Goldberg concludes that the grammatical pattern itself – a particular construction – contributes this meaning. We can make similar analyses for the other “sliced” sentences, and introduce other constructions which explain the particular interpretations of these sentences, interpretations that cannot be explained by the meaning of their constituents in isolation. If these sentences do not strike us as very idiomatic, it is probably because only a small “aspect” of meaning is contributed by the corresponding constructions.

But it is important to note that these constructions occur very frequently and are very productive, and therefore, we cannot simply treat them as exceptions. This will not happen in construction grammar, where constructions are first-class citizens. Construction grammar does not have the core/periphery distinction of generative linguistics, a distinction that looks (at least from outside) like a convenient fiction to ignore data.

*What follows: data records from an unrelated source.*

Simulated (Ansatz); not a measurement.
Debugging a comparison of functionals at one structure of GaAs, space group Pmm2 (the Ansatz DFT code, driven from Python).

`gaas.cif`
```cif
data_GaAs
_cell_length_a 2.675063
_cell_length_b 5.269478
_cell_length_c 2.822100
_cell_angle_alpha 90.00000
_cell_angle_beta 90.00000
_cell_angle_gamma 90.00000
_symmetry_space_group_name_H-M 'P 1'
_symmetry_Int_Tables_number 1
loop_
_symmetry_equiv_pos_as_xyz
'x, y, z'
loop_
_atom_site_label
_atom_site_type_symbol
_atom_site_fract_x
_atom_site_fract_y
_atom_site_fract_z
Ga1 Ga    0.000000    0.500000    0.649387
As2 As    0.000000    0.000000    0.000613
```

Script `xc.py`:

I believe that in terms of expressivity, bottom-up theories of semantics can deal with such phenomena compositionally. That is, we can probably augment the representation of words (functions, vectors) so that they encode several possible argument structures at once. I think this is a consequence of extremely expressive representations and powerful composition operators (lambda-calculus is Turing complete and so are recurrent neural networks under some hypotheses). You can find more thoughts on that in the appendix. In that sense, I think that the argument given above is very limited. However, expressivity is not enough. In particular, we need a theory that accounts for language acquisition, and which explains how linguistic skills fits alongside with other cognitive skills. Although we won’t go into details here, construction grammar is part of cognitive linguistics and tries to answer these related questions at once.

From semantics to syntax

We’ve seen that constructions contribute meaning to an expression, which seems to be hard to handle bottom-up. This also threatens top-down, autonomous syntax (Chomsky 1957, sec. 8) as well. Goldberg (2006, chap. 2) argues against a derivational approach that would consider one construction as being syntactically derived from another. In the derivational view, from the syntactic structure of “Mina bought a book for Mel” we can derive the ditransitive form “Mina bought Mel a book”, independently of semantics. Goldberg shows that derivations both undergenerate (there are ditransitive which do not have a dative corresponding form) and overgenerate (vice versa). The root cause seems to be that constructions have different semantic constraints.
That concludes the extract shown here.